Showing that $G$ is sequentially closed in $X^*$ with the $\sigma(X^*,X)$ topology.

Question

Let be $X$ Banach space. Let $Y$ be a linear subspace of $X^*$ such that $Y$ is dense for $\sigma(X^*,X)$. Let $\sigma(Y)$ be the sigma algebra on $X$ generated by sets of the form $$\{x\in X:(\langle x, x_1^*\rangle,\ldots,\langle x, x_n^*\rangle)\in B\},\;\;\;\;(1)$$ for all $n\geq 1$ where $x_1^*,\ldots,x_n^*\in Y$ and $B$ is a Borel subset of $\mathbb{R}^n$. Let $$G=\{x^*\in X^*: \text{ the map } x\to\langle x,x^*\rangle \text{ is }\sigma(Y)\text{-measurable}\}.$$ I want to show that $G$ is sequentially closed in $\sigma(X^*,X)$.

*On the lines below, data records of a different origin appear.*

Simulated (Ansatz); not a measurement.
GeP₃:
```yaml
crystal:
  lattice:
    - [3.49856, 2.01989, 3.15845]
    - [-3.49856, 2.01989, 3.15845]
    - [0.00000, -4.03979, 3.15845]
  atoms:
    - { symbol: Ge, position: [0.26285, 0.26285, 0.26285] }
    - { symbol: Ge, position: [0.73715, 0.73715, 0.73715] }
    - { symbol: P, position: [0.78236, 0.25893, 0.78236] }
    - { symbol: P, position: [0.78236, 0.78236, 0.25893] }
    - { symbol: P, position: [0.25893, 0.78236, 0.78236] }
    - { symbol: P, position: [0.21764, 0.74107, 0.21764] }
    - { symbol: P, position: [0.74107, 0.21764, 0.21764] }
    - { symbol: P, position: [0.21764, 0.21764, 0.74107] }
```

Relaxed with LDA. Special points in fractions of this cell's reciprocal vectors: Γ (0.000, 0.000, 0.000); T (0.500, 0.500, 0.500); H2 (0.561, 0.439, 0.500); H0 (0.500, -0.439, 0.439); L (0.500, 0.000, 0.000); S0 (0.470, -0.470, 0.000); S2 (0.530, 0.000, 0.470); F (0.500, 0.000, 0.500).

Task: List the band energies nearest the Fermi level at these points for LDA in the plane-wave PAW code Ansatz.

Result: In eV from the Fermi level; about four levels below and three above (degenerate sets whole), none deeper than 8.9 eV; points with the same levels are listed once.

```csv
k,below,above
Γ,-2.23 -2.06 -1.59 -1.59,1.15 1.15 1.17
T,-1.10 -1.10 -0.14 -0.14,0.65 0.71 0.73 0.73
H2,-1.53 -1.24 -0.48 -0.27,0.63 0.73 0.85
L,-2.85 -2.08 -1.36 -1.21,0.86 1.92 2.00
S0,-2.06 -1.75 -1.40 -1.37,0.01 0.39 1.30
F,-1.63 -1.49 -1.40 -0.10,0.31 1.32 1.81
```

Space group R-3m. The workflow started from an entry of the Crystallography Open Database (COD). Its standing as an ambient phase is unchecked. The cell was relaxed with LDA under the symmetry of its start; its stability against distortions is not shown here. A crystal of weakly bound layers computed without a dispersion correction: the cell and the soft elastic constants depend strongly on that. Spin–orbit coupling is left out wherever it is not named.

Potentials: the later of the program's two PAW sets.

I would try to show that if $\{x_n^*\}$ is a sequence in $G$ such that $x_n^*\stackrel{*}{\rightharpoonup} x_0^*\in X^*$ then $x_0^*\in G$. For this I would need to show that for every Borel subset $B$ of $\mathbb{R}$, the set $(x_0^*)^{-1}(B)\in\sigma(Y)$. Now, weak$^*$ convergence implies that for all $x\in X$ we have $\langle x,x_n^*\rangle\to\langle x, x_0^*\rangle.$ But how to proceed from here?

I'm finding it difficult to write $(x_0^*)^{-1}(B)$ as countable unions/intersections of sets of the form (1). Any hints?

Answer 1

Your approach is already a good start.

Here is a sketch for the rest.

There is, however, a simplification: If you want to show that a map $f:X\to \mathbb R$ is measurable, it suffices to check that the preimages of sets of the form $(-\infty,c)$ for $c\in\mathbb R$ are measurable. Thus you need to check the measurability of the set $$ A_c:=(x_0^*)^{-1}((-\infty,c))=\{x \in X : \langle x,x_0^*\rangle < c\} $$ is measurable. For this, one can show the equivalence $$ \langle x,x_0^*\rangle < c \Leftrightarrow \exists N_x\in\mathbb N \forall n\geq N_x : \langle x,x_n^*\rangle < c. $$ Using this equivalence, one can rewrite $A_c$ as a countable union of a countable intersection of measurable sets.

If I am not mistaken, this method should work for all sigma algebras on $X$.

Answer 2

You can repeat the argument in measure theory that shows that pointwise limits of measurable functions are measurable.

Assume for now that $x_n^*$ is real.

First, let $s_0^*=\sup_nx_n^*$, in the sense that $s_0^*(x)=\sup_nx_n^*(x)$. This is measurable: $$ (s_0^*)^{-1}(a,\infty)=\{x:\ s_0^*(x)>a\}=\bigcup_n\{x:\ x_n^*(x)>a\}=\bigcup_n(x_n^*)^{-1}(a,\infty)\in\sigma(Y). $$ As $\inf M=-\sup(-M)$, you also get that the infimum is measurable.

Next you go for $\limsup$: you have $\limsup_n x_n^*=\inf_m\sup_{n>m}x_n^*$, so measurable. Now, if $x_n^*\to x_0^*$, you have $$x_0^*=\lim_nx_n^*=\limsup_nx_n^*, $$ so measurable.

In the general case, $x_n^*=\operatorname{Re}x_n^*+i\operatorname{Im}x_n^*$ is a linear combination of measurable, so measurable.